Don’t confuse Toyota for GM

It’s easy in times like these to ask if Toyota has peaked, to compare the Japanese automaker’s status to General
Motor’s dominance in the U.S. in the ’50 and ‘60s and its subsequent decline.

But that would
be a mistake, says Bruce Belzowski, an auto analyst at the University of Michigan’s Transportation Research Institute.

Unlike GM in its glory days, Toyota is fighting several strong competitors in a global economy, Belzowski reminds.
Thus Toyota can’t afford to grow complacent and take its eye off the ball.

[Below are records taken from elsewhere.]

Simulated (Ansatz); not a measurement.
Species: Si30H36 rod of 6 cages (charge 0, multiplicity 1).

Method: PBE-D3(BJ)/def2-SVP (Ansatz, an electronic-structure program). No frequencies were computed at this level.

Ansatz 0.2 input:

Toyota is back in the news again
this week with another embarrassing recall. This time it’s over faulty gas pedals. Just weeks ago, the federal government
began investigating complaints of rust in frames of its Tundra pickup trucks.

Toyota, which supports thousands
of automotive jobs through its assembly plant in the southwestern Indiana town of Princeton, is dealing with two overarching
problems. One is sluggish sales caused by the global economic downturn. The other is a string of once-uncharacteristic recalls,
the result of its quick expansion over the past decade into a global powerhouse.

The sales downturn will go away
as the economy recovers, Belzowski predicts. And Toyota is bearing down on the quality problems by asking fundamental questions
about its internal processes.

Belzowski believes global competition has become so intense that in a given five-year
period, Toyota or any one of a handful of other companies could rise to dominance. In other words, the future can still belong
to Toyota.

What do you think? Has Toyota peaked, or will it rise to a long period of dominance? Have the recalls
given you pause about buying its vehicles?